130K views 88 replies 38 participants last post by  Cannonf700 
#1 ·
I've tried my Google Fu and I'm not coming up with much here.

Just got a 2013 Stumpjumper Comp 29 HT for my wife (second hand so no warranty) and the rear hub sounds terrible. It rolls but sounds gritty and as if there is no grease in it or it is already shot. ** I should add that I've found a lot of complaining of these hubs being poor quality, but no info on how to remedy the issue.
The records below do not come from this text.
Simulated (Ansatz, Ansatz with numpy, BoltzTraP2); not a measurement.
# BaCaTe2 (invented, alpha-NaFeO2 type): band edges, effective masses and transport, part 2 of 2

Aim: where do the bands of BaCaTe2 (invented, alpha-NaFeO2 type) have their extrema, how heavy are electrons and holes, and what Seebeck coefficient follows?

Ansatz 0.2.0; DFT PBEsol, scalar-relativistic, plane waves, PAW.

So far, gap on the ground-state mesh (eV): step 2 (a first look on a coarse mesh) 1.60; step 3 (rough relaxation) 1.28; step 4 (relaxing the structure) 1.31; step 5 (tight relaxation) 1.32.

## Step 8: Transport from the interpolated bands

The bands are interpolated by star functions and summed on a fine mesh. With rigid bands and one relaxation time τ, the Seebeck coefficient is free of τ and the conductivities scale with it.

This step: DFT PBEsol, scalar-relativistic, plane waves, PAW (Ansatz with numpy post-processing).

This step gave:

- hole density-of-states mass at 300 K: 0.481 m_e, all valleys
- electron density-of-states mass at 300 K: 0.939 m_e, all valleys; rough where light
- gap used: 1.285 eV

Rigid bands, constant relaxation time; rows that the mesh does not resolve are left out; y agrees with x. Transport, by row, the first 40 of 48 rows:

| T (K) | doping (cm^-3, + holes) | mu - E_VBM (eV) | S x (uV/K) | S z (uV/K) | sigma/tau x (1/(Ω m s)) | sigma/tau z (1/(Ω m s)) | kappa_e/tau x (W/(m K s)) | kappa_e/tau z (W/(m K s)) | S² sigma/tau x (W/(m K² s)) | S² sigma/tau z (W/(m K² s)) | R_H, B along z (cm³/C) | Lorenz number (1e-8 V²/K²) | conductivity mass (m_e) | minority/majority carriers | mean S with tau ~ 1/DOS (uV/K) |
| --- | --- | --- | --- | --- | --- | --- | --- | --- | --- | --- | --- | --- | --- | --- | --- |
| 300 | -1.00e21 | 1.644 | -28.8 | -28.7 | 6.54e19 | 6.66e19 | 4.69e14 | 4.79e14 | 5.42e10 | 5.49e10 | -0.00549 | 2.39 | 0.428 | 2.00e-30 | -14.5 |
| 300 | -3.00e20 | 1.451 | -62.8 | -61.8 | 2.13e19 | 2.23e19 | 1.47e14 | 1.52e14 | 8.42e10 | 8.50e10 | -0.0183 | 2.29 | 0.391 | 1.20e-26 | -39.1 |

I'm looking for two things. A repair manual or any help on dis-assembly so that I can service it myself to try to salvage...or help finding the exact dimensions of the hub so I could buy an upgrade/replacement hub and lace it up with the same spokes to keep costs down. I've heard that the X-9 hubs can be swapped in...any others that folks know off hand? She gets jealous of the clicks from my Hope hub so loud is OK.

Thanks for any help!
 
#2 ·
I saw a post somewhere that showed a hole drilled into the hub to allow lubricant to be added. I have had one fail on my Stumpjumper and the LBS replaced it at my cost so no warranty is really not an issue. I also have one on my Camber that I am awaiting the same issue to occur somewhere down the road since they are notorious for failure. Not sure if that post is still here but you are welcome to search for it. I think replacement is the best option, go to LBS and just order one.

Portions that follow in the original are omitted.